Personal trainer Ashley Borden has worked with a range of celebrities, including Ryan Gosling, Reese Witherspoon, and Christina Aguilera. She clearly knows her stuff, and she’s sharing her tips in a new interview with Healthista.
Among Borden’s go-to exercise methods is high-intensity interval training, better known as HIIT, a training method that encourages people to work out at 100-percent intensity for quick bursts, followed by short periods of recovery. “It’s efficient, burns fat, [helps you gain] muscle, and you can do it anywhere without equipment—just your body weight,” Borden says.
But there’s an additional benefit of HIIT that happens long after people stop sweating. “HIIT also allows for a fantastic postexercise metabolic boost called the EPOC effect,” Borden says. Meaning, after a HIIT training session, your body continues to burn extra calories.
It sounds too good to be true, but Albert Matheny, M.S., R.D., C.S.C.S., of SoHo Strength Lab and Promix Nutrition, tells SELF that it’s legitimate. EPOC stands for Excess Postexercise Oxygen Consumption, which basically means that your body’s oxygen consumption goes up after you do a hard workout.
“Your body is working to adapt to the exercise it performed,” Matheny explains. The increased metabolism is a result of your body replenishing the phosphagen system (your body’s metabolic system responsible for short bursts of exercise), oxidizing lactic acid, and the increase in body temperature that you get from exercise, he says.
Doug Sklar, a certified personal trainer and founder of New York City–based fitness training studio PhilathroFIT, tells SELF this basically means that your body is burning more calories after exercise than it was before in an attempt to return to its normal resting state. “A common analogy to describe the EPOC effect is how a car engine stays warm for a while after shutting the car off, before returning to its normal, nonrunning temperature,” he explains.

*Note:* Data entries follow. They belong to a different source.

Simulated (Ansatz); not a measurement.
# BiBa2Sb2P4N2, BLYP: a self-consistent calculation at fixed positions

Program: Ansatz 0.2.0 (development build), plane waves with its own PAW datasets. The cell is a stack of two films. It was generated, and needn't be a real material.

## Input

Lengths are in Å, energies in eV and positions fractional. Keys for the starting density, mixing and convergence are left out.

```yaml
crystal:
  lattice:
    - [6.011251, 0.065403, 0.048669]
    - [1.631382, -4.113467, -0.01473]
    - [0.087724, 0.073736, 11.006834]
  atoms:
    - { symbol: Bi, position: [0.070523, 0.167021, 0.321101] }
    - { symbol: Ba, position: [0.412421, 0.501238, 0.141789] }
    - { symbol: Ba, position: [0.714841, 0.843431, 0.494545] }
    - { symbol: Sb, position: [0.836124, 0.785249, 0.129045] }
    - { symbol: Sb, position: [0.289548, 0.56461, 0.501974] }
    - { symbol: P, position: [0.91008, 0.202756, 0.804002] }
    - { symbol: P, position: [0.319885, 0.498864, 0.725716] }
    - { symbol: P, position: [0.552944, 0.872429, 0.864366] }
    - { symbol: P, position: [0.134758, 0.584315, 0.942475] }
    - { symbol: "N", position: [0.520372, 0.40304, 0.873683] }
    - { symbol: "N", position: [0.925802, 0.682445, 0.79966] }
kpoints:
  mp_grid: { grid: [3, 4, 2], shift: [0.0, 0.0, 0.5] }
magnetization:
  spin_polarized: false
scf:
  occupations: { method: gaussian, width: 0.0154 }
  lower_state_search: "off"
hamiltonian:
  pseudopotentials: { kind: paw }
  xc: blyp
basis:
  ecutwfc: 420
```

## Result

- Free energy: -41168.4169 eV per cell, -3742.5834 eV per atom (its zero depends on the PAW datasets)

Due to various factors, it’s difficult to gauge exactly how many calories you’ll burn during EPOC, but Sklar says it’s likely to be less than 15 percent of the total calories you burn overall from your workout. The exact amount varies from person to person, and it’s usually determined by how much muscle mass someone has.
People who are very muscular will burn more calories from EPOC than those with less muscle. The length of your EPOC also depends on how intensely you exercised, Sklar says—the higher the intensity, the longer the EPOC effect.
Although HIIT is great for EPOC, it isn’t the only exercise that has this result. Matheny says heavy lifting can have the same impact, as can jumping rope. Full-body strength training with little rest will create the biggest EPOC effect, Sklar says, adding that the reverse is also true: Lower-intensity exercises, like running at a steady pace, won’t produce a strong EPOC effect.
But Matheny stresses that it’s important not to do HIIT or high-intensity exercises every day, since pushing yourself to the limit daily can lead to overtraining and injury. “It is only a matter of time,” he says.
However, if you want to mix up your workouts and are looking for a way to burn extra calories, it’s good to know that doing high-intensity exercises may help. Just keep this in mind, per Sklar: “The higher the intensity of your chosen exercise, the more significant the EPOC.”